Why did the U.S. unemployment rate used to be so low? (and why it can be very low again) asked Regis Barnichon and Andrew Figura (Adapted choosen excerpts by Job Market Monitor to follow)
Between 1979 and 2000, the unemployment rate displayed a secular decline of about 2 ppt and reached 3.8% in April 2000, its lowest value in the last 40 years. This secular decline in unemployment since the early 1980s can be attributed to two, and only two, main forces:
- the aging of the baby boom and
- a decline in willingness to work, captured by a decline in the fraction of inactive individuals at the margin of the labor force.
The component of unemployment driven by hiring and layoffs displays little evidence of a trend. Since labor demand based of unemployment trend should have affected the hiring and layoff components, the author conclude that labor demand based explanations are unlikely in their current form.
However, hiring and layoffs account for most of unemployment fluctuations at business cycle frequencies. The U.S. labor market thus seems to be characterized by a trend-cycle dichotomy, in that different forces seem to drive the cycle and the trend.

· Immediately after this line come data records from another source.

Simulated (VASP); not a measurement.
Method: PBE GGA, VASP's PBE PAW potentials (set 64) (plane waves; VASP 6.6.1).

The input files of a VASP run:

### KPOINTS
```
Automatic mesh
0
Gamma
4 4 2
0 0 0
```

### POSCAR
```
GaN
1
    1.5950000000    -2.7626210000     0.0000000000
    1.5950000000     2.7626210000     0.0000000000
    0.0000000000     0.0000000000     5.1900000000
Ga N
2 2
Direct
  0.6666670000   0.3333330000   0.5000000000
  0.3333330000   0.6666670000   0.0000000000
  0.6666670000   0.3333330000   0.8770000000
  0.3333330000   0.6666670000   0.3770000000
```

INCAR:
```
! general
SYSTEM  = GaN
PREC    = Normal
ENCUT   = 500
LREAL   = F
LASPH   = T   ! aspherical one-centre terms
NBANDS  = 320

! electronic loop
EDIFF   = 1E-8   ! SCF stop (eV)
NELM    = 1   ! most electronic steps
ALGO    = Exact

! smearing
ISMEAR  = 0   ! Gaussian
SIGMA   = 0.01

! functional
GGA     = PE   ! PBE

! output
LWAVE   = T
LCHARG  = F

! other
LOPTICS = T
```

The author find that the downward trend in unemployment since the early 80s (about -2 ppt) is driven by:
(i) demographics, i.e. the aging of the baby boom generation, which lowered the unemployment rate by about 1ppt and
(ii) a secular change in the composition of the inactivity pool, and more specifically, a downward trend in the fraction of marginally attached individuals since the mid 90s, which lowered unemployment by about 3/4 percentage point.
These forces are still present today but are masked by an exceptionally low (and likely transitory) labor demand.